Territorial NDP and Liberal leaders say the Yukon government's plans to file an appeal of the Peel watershed decision shows bad-faith bargaining, and undermines the spirit of the umbrella final agreement.

Territorial NDP and Liberal leaders want government to abandon appeal

Opposition MLAs are criticizing the Yukon Government's decision to appeal a Yukon Supreme Court decision that overturned a controversial land use plan for the Peel Watershed. (CBC)

Yukon's opposition politicians say the territorial government is being bull-headed by seeking an appeal of the Yukon Supreme Court decision on the Peel watershed plan.

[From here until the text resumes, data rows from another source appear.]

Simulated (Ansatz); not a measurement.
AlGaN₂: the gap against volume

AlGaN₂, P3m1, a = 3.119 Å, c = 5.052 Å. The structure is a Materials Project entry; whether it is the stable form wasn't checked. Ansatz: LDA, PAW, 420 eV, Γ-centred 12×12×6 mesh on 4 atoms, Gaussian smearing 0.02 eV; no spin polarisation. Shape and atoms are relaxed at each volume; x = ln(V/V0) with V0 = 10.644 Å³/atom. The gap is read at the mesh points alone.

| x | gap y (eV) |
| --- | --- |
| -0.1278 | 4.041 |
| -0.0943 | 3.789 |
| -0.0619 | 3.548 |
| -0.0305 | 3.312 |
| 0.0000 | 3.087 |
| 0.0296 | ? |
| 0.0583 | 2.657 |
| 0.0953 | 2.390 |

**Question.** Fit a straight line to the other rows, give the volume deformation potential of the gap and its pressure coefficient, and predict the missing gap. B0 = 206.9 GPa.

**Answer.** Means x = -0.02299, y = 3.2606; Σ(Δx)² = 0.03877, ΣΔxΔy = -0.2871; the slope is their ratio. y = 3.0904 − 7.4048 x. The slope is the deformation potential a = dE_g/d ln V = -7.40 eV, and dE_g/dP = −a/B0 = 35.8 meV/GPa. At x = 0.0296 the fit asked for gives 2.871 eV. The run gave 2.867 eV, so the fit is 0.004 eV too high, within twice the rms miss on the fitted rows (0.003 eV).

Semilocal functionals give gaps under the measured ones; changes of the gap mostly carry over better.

Both NDP leader Liz Hanson and Liberal leader Sandy Silver are critical of the governing Yukon Party's decision to appeal a December ruling by the Yukon Supreme Court that effectively quashed the Yukon government's land use plan for the watershed.

The ruling found that the Yukon government’s modifications to the plan did not respect the land use planning process set out in the territory’s umbrella final agreement with First Nations. Premier Darrell Pasloski has said the ruling undermines the authority of the territorial government.

"They are essentially trying to 'unwrite' a covenant, an arrangement between us as citizens and agreements between governments," said Whitehorse Centre MLA Hanson.

"I think it's fundamentally flawed, and in the long term, will be very, very expensive."

Liberal leader Silver, who represents the Klondike riding, says the government bargained in bad faith during the planning process. 

"We noticed that the modifications at that time were window-dressing at best, and now we find out that their plan really was to reject outright that plan and replace it with their own," he said.

Pasloski has argued that because the Peel watershed is public land, the territorial government should have the final say when it comes to its use. The Yukon government's land use plan provides protection from development for less than 30 per cent of the watershed, as opposed to up to 80 per cent called for by the Peel Watershed Planning Commission.

Silver said Pasloski and the territorial government refused to be honest when it chose to modify the commission's final plan.

"With one word: 'modify,' the Yukon Party government proved to be extremely disingenuous as to their real intentions, which was a full-out rejection of the plan," he said.

"So for them to say 'Now we want to have our democratic right as a freely-elected government,' well, they missed their chance."

Both Hanson and Silver say the Yukon's reputation as a predictable place to do business will be damaged, and that it's not enough to wait for the next election. They want the government to abandon its appeal now.